Welcome to the 14th edition of our very own social experiment dubbed the Akira Kurosawa Online Film Club! For us, fourteen is an excellent number indeed, for it signifies the arrival of Kurosawa’s 1980 opus Kagemusha for discussion.
Written at a time when Kurosawa hadn’t had a major Japanese studio behind him for almost 15 years, Kagemusha ended up marking something of a career rebirth for the director. And this is, famously, thanks to quite a surprising chain of events.
When Kurosawa first presented to Toho his plans for Kagemusha, which he at the time considered the most bankable of his three current projects (the other two being Ran and Masque of the Red Death), the company decided to pass, stating that Kurosawa’s estimated budget of $5.5 million (equivalent to around $18 million in 2009 if adjusted to inflation) was more than the company could give at a time when the Japanese film industry was struggling, and an average Japanese film cost one million US dollars to make.
Enter George Lucas, stage left, who had just a year earlier sculpted 121 minutes worth of solid marketing gold and decided to call it Star Wars. When Lucas, who has made no secret of the degree to which Kurosawa’s Hidden Fortress influenced his space opera, learned about the situation, he called Alan Ladd Jr. (future producer of Blade Runner, among other things) who at that point worked at 20th Century Fox. Lucas then used his newly acquired influence over Ladd and Fox to bring the Hollywood studio to the table, suggesting that Fox co-finance Kagemusha in exchange for the foreign rights. Lucas, who in film circles is at least equally well known for his business skills as for his film making, played his cards extremely well there. He knew that Fox would have difficulties saying no to a man who had just given them one of the most successful films of all time and promised at least two more. He also knew that if Fox displayed interest in the film, Toho would find it harder to refuse to finance it. And Lucas was absolutely right.

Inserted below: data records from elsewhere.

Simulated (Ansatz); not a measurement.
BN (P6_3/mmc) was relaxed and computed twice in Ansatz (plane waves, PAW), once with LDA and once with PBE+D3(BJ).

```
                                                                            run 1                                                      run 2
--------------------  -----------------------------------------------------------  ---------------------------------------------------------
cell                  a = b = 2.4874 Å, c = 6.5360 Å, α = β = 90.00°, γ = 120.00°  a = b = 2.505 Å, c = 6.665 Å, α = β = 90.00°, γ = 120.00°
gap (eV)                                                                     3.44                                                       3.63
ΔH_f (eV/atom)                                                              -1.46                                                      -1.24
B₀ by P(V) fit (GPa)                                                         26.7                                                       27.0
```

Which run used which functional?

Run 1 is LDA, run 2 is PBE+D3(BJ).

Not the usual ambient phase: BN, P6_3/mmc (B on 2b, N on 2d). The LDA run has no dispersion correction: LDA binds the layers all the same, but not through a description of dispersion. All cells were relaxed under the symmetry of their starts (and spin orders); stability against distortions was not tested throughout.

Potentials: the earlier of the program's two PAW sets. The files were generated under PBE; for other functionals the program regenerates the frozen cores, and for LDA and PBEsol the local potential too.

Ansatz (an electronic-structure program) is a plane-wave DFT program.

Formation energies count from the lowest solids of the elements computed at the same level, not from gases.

Toho ultimately ended up spending around $6 million on the project. Luckily for everyone involved, the film proved a big hit, and made double that much in Japan alone. Although Kurosawa would release only one more film in the 1980s, Kagemusha opened new doors and investor models for him, and the next two Kurosawa films would both be at least partly financed by foreign investors.
Another famous piece of trivia about Kagemusha has to do with the lengths to which Kurosawa went in preparing for the shoot. Due to the mentioned difficulties in finding financing, and thinking that he would never be able to film the story, he had started drawing the script, directing it over and over again in his head. By the time Lucas had intervened and Kurosawa suddenly found himself on the director’s chair, the director knew exactly what he wanted, and had a huge number of drawings to illustrate it with. Even with the production being marred by numerous setbacks and changes, including the departures of both the film’s original star and composer, the extreme preparation is quite noticeable on screen, some have even suggested distractingly so.
As always, you can find more background information for Kagemusha and other films from the Kurosawa bibliography. As for the film itself, the Criterion edition is once again the best choice available, at least for the English speaking world. Do note that it is also the only English version of the film with the original Japanese running time of 179 minutes. The other versions are all 17 minutes shorter (the so-called “international cut”, also by Kurosawa), and lack among other things Takashi Shimura’s last appearance in a Kurosawa movie.
And now that we have got the clichés out of the way, the floor is yours. What is your take on Kagemusha? Too much red? Over-acting from Nakadai and some of the extras? Beautifully haunting music? A fascinating discourse on subjectivity, horrors of aggression and the paradoxes of identity? Kurosawa’s ultimate statement of pessimism and bitterness? More entertaining than contemplative? An educational masterpiece? A dress rehearsal for Ran?
Head over to the forums, and let us know!
For those that don’t have this movie in the USA, the TCM channel will be running this on June 11th. I do believe it’s the Criterion release that will be shown.
One of my favorite Kurosawa, I hope to end my absence in the film club with this movie.
And on a side note:
While American films started to explore in a limit fashion the new Japan around the late 1970’s in a more positive light, outside the still prevalent in America, militarist WWII Japan perception. It had little effect in Japan itself, or to the average American. However when the relation of America and Japan on Kagamusha was successful, and later a continuation of American funded Japanese films. The Japanese found it wise to consider investing in American films, largely ones that couldn’t find American funding, most in part due to showing the Japanese in a positive image. (Not to say American studios didn’t want to show Japan as good, they simply thought America didn’t care about the Japanese-which was true in many respects.) So towards the early 1980’s to the mid 1990’s you start to see a abundance of American films featuring Japanese and Japan funded by Japanese. None of this film were of major importance, but collectively it is however arguable, this help change mass American ideals towards the Japanese. The largest of which was the perception that buying Japanese wasn’t going to support the “enemy”. All this helping stabilize the Japanese boom in the late 70’s to late 90’s, to which of course allowed Japan to become the 2nd largest economy, and very close ally to America.